Back from NZGDC - Playing the Game with Fresh Eyes!

I had the opportunity to travel to and present at NZGDC on prototyping/game design, which was a fantastic experience. The talk slides can be found here

One of the key components of my talk was to present the idea of failing early, focusing on game mechanic development and finding the 'fun' or engagement in a systematic way. But I've also tried to promote the idea of chaotic idea generation - finding inspiration in everything and subverting player/genre expectations where you can.

Regardless, I'm back in Melbourne now and have been driven by a lot of positive feedback by friends/acquaintances to continue these blogs. Some people had been keeping tabs on this project, affectionately now known as 'Afterciv'. I'll blame you all when I get sued.

Coming back to Afterciv

With fresh eyes, a hazy memory and less bright-eyed enthusiasm, I took today to 'replay' the game from the initial rule set to see how it went. So a key advice here - record all of your rule sets as you develop them. I found that having a list, largely linear, allowed for me to open the prototyping round almost the same as a board-game setup. Clear the tiles, pieces, read the setup and start placing pawns down. I decided to start this round with two objectives:

  1. Play until I had completed all existing rules.
  2. Try to stabilize the game economy so that I can work out what the next rules are. 
  3. Assess how the opening sequence feels if I move my 'survivor' pieces a bit further before making camp. 
 
The opening round begins the same - Survivor and Scavenger. I hadn't yet applied the resource pressures yet and I'm not convinced it is a good idea at the start but it ends up having merit.

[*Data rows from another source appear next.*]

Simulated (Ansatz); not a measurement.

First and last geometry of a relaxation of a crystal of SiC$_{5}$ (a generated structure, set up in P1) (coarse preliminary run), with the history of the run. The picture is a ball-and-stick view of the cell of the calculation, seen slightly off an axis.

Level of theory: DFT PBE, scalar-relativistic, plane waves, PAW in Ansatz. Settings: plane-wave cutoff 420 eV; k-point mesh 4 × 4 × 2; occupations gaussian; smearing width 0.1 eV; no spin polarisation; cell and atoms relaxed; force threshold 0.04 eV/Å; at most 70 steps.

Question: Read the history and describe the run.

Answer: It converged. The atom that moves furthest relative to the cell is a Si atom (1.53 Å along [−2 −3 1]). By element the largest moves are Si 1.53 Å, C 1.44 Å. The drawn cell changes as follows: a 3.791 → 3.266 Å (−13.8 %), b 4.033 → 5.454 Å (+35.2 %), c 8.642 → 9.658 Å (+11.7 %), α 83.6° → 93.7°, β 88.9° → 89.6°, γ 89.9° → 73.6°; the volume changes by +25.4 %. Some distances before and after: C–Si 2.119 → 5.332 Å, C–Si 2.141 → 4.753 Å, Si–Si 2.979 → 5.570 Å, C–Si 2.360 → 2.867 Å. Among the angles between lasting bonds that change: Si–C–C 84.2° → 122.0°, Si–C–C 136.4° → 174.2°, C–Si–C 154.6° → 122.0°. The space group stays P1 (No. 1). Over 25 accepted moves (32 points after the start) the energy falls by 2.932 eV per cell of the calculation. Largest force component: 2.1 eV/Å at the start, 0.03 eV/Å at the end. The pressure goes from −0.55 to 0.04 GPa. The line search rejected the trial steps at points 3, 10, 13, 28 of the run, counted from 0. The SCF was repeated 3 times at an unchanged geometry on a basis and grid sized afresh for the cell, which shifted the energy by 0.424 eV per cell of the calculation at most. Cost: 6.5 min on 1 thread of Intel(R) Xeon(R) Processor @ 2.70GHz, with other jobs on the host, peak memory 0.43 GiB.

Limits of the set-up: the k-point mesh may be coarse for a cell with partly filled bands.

The opening round begins the same - Survivor and Scavenger. I hadn't yet applied the resource pressures yet and I'm not convinced it is a good idea at the start but it ends up having merit.

 

At the opening round, I've noticed that there's a little problem - I haven't yet defined what sight lines are. How many tiles, conditions of sight, how pawns can see or discover new tiles based on tile properties. Following from that, I've had to include a new tile condition - the 'discovered' Fog of War. This is pretty common product and mechanic in many games and it has a few key uses - some of which don't apply to prototypes on paper, but down the line, they're necessary for performance and calculations 'behind the scenes'. 

I haven't yet determined how important Fog of War is, but I've stumbled onto an interesting concept - when the initial resource 'down tick' is applied due to the pawns requiring upkeep, the Fog of War becomes a menacing element. At a high consumption rate you only have 5-6 turns to not only find a camp but also to offset your food/water debt. Discovering a lake or forest becomes critical to settling - and I've already screwed myself in this specific instance. 

 
Some key elements to notice here: I've moved too far south, moving into the wasteland tiles. I'm down on water and food, it'll take me a couple turns to move back up to make camp. Also, a UI prototyping thing, I've changed the resource counters to have more feedback.

Some key elements to notice here: I've moved too far south, moving into the wasteland tiles. I'm down on water and food, it'll take me a couple turns to move back up to make camp. Also, a UI prototyping thing, I've changed the resource counters to have more feedback.

 

So today I've hit that dread moment when you need an excel sheet to start recording tile values and conditions. This is because I don't like having to guess/ make-up values of tiles being worked. The key approach I've found that worked well with tackling Excel has been to focus on the most basic formula that you need - which for me was 'Survivor Pop has -1 food and -1 water upkeep per turn'. The rest of the calculator is now based around this core concept, as it gives me an oversight of each unit's population size, the overall pool and the upkeep of each unit. I linked all the tables together so that I can play with values rapidly, as playing with those values is an entire job in itself.

The next step after this is to build the table for tilesets and their conditions so that I can calculate the positive/production values each turn, to help offset the upkeep. This should allow me each turn to see if we're operating at a deficit or surplus, and also be able to properly play the game rounds without doing pen/paper. This might not seem like an important step, but I want to rapidly move towards a 30x30 grid to play on. 

AC07.PNG

So after this I included in a quick calculator to help me figure out what happens to tiles when they're being worked - I actually royally screwed this up, as the table isn't a good solution to how I can calculate the overall production/upkeep per turn. I'm going to need to figure out a good solution to that and probably brute-force the entire table. At this stage of prototyping this is quite necessary to figure out some internal system design if this ever moves onto an interactive digital prototype and I don't want to delegate any of my time figuring out raw values.

AC08.PNG

The basic idea behind this value table was that I wanted to immediately apply production bonuses for having units on a tile, with the intent that work crews can further build things on them -and- buildings can be added on owned tiles. This table is useful for now, but I'm going to have to rework a lot of the base structure so that I can add 'how many tiles are being worked' and 'by whom/what conditions', in order to get a total sum value of all production occurring per turn. 

That's it for today's log - we've covered the digitization and automation of some basic rules. The opening moves of the game plays well and there's a sense of pressure to immediately get started on a camp as your supplies run low. I'm going to work on a bit more of the basic rule loops and fix that table.